You are viewing a plain text version of this content. The canonical link for it is here.
Posted to solr-user@lucene.apache.org by Christopher Ball <ch...@metaheuristica.com> on 2010/03/04 20:35:16 UTC

Count Sum of Term Occurrences?

How can I count the total number of a specific terms occurrences?

 

How can you get the total number of occurrences of a term across all
documents (e.g. Sum of the number of occurrences of a specific term in each
doc)? 

 

For example, I have 3 documents, document #1 has "The green bird is flying"
document #2 has "The green Car has a green driver", and document #3 has "I
just love the color green, oh green, such a nice green, I wish I were
green". 

 

I know the Terms component will give me the number of documents which have
the word green (in my example '3') but I want the sum occurrences (in  my
example '7').

 

C


Re: Count Sum of Term Occurrences?

Posted by Ahmet Arslan <io...@yahoo.com>.

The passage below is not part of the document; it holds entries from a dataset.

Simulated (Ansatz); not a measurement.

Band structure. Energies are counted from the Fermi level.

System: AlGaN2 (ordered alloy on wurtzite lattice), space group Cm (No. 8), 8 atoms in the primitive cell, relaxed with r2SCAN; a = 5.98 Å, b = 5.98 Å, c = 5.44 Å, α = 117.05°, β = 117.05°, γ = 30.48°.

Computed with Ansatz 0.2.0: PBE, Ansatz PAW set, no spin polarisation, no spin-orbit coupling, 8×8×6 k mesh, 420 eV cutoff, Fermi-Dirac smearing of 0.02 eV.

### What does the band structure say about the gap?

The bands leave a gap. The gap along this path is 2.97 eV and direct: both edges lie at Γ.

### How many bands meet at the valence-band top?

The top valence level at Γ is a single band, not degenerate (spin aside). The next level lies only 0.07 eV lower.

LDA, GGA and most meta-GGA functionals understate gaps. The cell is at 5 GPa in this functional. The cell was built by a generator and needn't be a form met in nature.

> How can I count the total number of a
> specific terms occurrences?
> 
>  
> 
> How can you get the total number of occurrences of a term
> across all
> documents (e.g. Sum of the number of occurrences of a
> specific term in each
> doc)? 
> 
>  
> 
> For example, I have 3 documents, document #1 has "The green
> bird is flying"
> document #2 has "The green Car has a green driver", and
> document #3 has "I
> just love the color green, oh green, such a nice green, I
> wish I were
> green". 
> 
>  
> 
> I know the Terms component will give me the number of
> documents which have
> the word green (in my example '3') but I want the sum
> occurrences (inĀ  my
> example '7').

So you want collection frequency instead of document frequency. You can modify TermsComponent.java to do that by appending this code snippet after the line 'int docFreq = termEnum.docFreq();' :

TermDocs termDocs = rb.req.getSearcher().getReader().termDocs(theTerm);
int collectionFreq = 0;
while(termDocs.next())
collectionFreq += termDocs.freq();
docFreq = collectionFreq;